Why isn't 'mkdir -p' default?

    Why isn't mkdir -p default?

    mkdir: cannot create directory ‘/tmp/test/123’: No such file or directory
    

    It happened again - you forgot to create the damned parent directory first. Of course, mkdir can do it with the addition of a paltry -p flag. Now you commit a three-character change and re-run the failing CI job for the eighth time in a row.

    I've written quite a few shell scripts in my life. In every case, mkdir -p is the functionality I want, never regular mkdir non-p.

    So why not change the default behavior?

    The first reason I can think of is changing it could break compatibility. There are untold millions of "mkdir without -p" invocations out there. Some of them are probably depending on that exact behavior in some bizarre way.

    The second reason I have is about being intentional and explicit. Maybe the path you're mkdir-ing comes from a variable that was incorrectly set. If mkdir fails on this, whatever operation you were preparing is probably also going to fail instead of running erroneously on the wrong directory.

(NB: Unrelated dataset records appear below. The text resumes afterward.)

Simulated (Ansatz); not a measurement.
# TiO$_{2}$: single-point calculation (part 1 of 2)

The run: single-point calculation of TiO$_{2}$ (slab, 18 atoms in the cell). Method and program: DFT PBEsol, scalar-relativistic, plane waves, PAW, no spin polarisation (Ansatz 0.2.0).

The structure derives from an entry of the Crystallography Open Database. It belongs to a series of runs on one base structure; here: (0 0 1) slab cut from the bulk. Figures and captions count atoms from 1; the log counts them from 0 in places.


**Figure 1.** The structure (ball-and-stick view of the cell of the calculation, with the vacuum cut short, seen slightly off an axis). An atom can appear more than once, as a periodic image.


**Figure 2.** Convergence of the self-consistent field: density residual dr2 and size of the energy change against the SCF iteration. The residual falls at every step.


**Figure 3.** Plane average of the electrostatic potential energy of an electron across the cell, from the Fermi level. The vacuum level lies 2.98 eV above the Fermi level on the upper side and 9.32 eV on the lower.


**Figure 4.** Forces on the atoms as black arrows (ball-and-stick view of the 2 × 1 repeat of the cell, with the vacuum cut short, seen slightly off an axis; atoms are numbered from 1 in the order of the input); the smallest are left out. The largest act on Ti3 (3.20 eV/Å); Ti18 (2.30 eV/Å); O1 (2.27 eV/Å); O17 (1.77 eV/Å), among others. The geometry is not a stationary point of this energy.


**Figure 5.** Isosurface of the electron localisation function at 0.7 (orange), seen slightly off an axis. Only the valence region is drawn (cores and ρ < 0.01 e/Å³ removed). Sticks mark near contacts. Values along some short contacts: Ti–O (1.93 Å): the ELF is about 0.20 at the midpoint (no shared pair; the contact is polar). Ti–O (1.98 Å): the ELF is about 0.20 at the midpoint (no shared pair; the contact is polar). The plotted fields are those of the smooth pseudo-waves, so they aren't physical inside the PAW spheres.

    Generalizing the problem

    The point is, it's not just mkdir -p. When something becomes as ubiquitious as mkdir, it becomes hard to change. Even fixing 100% obvious bugs can cause pain for users of that thing.

    Think about the Rust standard library for a minute. Often it's accused of lacking common features that other languages include in their standards: http server, hashing, json parser, etc...

    Once a feature makes it into the standard library, it becomes basically permanent (we can all try to forget how disasterous the Python2 -> Python3 migration went).

    By not including these basic features directly in the standard, Rust is a bit more future-proof. When someone thinks of a better way to do async backends, for example, the community can migrate at its own pace and there isn't a breaking change to the standard involved.